While inflation is expected to moderate, there are “significant risks” to the outlook, Das told Bloomberg News Deputy Editor-in-Chief Reto Gregori at the India Credit Forum in Mumbai on Friday. He added that the central bank wasn’t “behind the curve” and needed to be “vigilant” on inflation.

The Reserve Bank of India has kept its key interest rate unchanged for almost two years, although signaled last week it may be preparing to ease after changing its policy stance to neutral. That comes as central banks around the world follow the US Federal Reserve in reducing interest rates, with Thailand the latest to surprise with a cut this week.

The timing of policy easing in India remains uncertain. While most economists had predicted the RBI would begin lowering rates in December, this week’s hotter-than-expected inflation data prompted economists to push out their rate-cut forecasts to next year. 

Das has repeatedly said the RBI wants to see inflation settling around the 4% target level on a durable basis before considering a cut. Deputy Governor Michael Patra has indicated that won’t happen until the fiscal year that starts April 1. 

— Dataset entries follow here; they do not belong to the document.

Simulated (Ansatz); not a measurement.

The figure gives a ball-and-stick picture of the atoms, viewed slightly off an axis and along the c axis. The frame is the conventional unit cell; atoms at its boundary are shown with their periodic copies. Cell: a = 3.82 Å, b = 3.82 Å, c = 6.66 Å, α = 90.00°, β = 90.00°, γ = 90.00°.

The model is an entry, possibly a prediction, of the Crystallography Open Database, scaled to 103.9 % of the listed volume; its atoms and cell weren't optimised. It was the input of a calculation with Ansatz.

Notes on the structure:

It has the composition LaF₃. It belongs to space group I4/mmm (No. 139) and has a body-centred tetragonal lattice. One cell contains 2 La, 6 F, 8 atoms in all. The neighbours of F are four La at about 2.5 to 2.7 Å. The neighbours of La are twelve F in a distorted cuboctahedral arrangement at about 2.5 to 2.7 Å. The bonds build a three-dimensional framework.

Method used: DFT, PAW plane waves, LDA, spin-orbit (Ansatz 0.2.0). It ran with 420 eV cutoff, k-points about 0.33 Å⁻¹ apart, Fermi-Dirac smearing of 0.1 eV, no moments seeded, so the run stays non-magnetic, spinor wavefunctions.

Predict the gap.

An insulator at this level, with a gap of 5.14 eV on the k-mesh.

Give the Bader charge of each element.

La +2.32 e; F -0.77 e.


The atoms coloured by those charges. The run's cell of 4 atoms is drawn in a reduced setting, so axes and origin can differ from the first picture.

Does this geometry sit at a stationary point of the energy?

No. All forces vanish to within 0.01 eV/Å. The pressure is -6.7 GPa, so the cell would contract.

Das’s comments on Friday were his first public statements on inflation since the worse-than-expected data, and comes against the backdrop of recent evidence showing India’s world-beating growth is starting to taper off and company profits are weakening. 

The RBI is more bullish about growth prospects compared with the market consensus and even the government. Das last week kept the central bank’s forecast for the current fiscal year unchanged at 7.2%, while the government’s own projection is a more subdued 6.5%-7%.